In the original GAN paper, the author proves that the optimal strategy for discriminator is predicting

\[D^*(x)=\frac{p_{data}(x)}{p_{data}(x)+p_{model}(x)}\]

By plugging it into the GAN objective function, one may find that the discriminator is actually an estimation of Jensen-Shannon divergence (JS divergence or JSD) of two distributions (data and model).

\[L(D^*,g_\theta)=2 JSD(\mathbb{P}_{data}\|\mathbb{P}_{model}) - 2\log2\]

This implies that the optimal strategy is when

\[\mathbb{P}_{data}= \mathbb{P}_{model}\]

. However, JS distance may become locally saturated and gets vanishing gradient to train the GAN generator if the discriminator is over-trained. Also JSD is a positive value.

Wasserstein GAN

To address this problem, Wasserstein GAN was proposed to use a different distance measurement for probability distributions, namely Earth-Mover (EM) distance or Wasserstein distance instead of JS divergence. The authors claimed that by using EM distance, one no longer needs to carefully maintain the balance between the generator and the discriminator, and, notably, the output of the discriminator is referred as the critic instead. EM distance serves as a good indicator of image quality of generated samples. The EM distance of two distribution is defined as

\[W(p_{data}, p_{model})=\inf_{\gamma\in\prod(p_{data},p_{model})}\mathbb{E}_{(x,y)\sim\gamma}\left[\|x-y\|\right]\]

EM distance is a more sensible distance measurement than JS divergence since EM distance is continuous and differentiable anywhere while JS divergence is not. The authors uses the Kantorovich-Rubinstein duality to derive the objective for Wasserstein GAN,

\[\min_G\max_{\|D\|_L\leq K} \mathbb{E}_{x\sim p_{data}(x)}[D(x)] - \mathbb{E}_{z\sim p_z(x)}[D(G(z))]\]

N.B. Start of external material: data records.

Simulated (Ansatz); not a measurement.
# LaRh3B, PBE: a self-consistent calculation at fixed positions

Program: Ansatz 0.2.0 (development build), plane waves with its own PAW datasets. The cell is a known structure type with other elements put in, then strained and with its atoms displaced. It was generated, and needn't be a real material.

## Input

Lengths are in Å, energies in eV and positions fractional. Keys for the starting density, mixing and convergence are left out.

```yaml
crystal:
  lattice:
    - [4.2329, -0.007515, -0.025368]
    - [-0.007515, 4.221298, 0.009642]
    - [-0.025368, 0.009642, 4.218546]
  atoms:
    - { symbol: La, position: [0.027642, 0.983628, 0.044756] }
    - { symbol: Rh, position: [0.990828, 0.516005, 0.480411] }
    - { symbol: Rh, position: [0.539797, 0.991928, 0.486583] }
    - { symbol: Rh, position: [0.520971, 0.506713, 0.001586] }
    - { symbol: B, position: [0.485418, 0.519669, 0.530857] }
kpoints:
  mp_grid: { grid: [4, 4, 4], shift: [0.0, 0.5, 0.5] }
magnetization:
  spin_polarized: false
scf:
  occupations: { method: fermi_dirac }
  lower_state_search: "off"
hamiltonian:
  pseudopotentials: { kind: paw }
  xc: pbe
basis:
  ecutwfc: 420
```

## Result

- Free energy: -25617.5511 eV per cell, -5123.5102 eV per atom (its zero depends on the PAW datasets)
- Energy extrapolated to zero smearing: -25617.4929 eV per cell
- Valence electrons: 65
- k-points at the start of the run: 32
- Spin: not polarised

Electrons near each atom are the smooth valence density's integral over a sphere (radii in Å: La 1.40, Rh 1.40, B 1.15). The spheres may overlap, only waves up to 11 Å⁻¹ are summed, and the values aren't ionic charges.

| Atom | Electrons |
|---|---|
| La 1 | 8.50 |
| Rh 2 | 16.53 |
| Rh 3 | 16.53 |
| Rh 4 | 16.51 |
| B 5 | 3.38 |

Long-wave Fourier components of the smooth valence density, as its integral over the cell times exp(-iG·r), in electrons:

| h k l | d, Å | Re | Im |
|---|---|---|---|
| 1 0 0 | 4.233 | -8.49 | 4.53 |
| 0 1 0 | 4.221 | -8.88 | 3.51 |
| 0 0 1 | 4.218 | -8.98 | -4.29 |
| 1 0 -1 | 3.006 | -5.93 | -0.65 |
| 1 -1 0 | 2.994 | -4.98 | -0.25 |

Note: The Kantorovich-Rubinstein duality requires the function to be K-Lipschitz. The authors suggest clipping the weights of discriminator to satisfy Lipschitz continuity.

Implementation details

The modification needed on implementation side is minor. One can change an original GAN into a Wasserstein GAN with a few lines of code:

  1. Use W-GAN loss function
  2. Remove the sigmoid activation for the last layer of discriminator
  3. Clip the weights of the discriminator after updates (e.g., to [-0.01, 0.01])
  4. Train discriminator more iterations than generator (e.g., train the discriminator for 5 iterations and train the generator for one iteration only at each round)
  5. Use Adam with momentum=0
  6. Use small learning rate (e.g., 0.00005)

Loss Sensitive GAN

Loss Sensitive GAN was proposed to address the problem of vanishing gradient. LS-GAN is trained on a loss function that allows the generator to focus on improving poor generated samples that are far from the real sample manifold. The author shows that the loss learned by LS-GAN has non-vanishing gradient almost everywhere, even when the discriminator is over-trained.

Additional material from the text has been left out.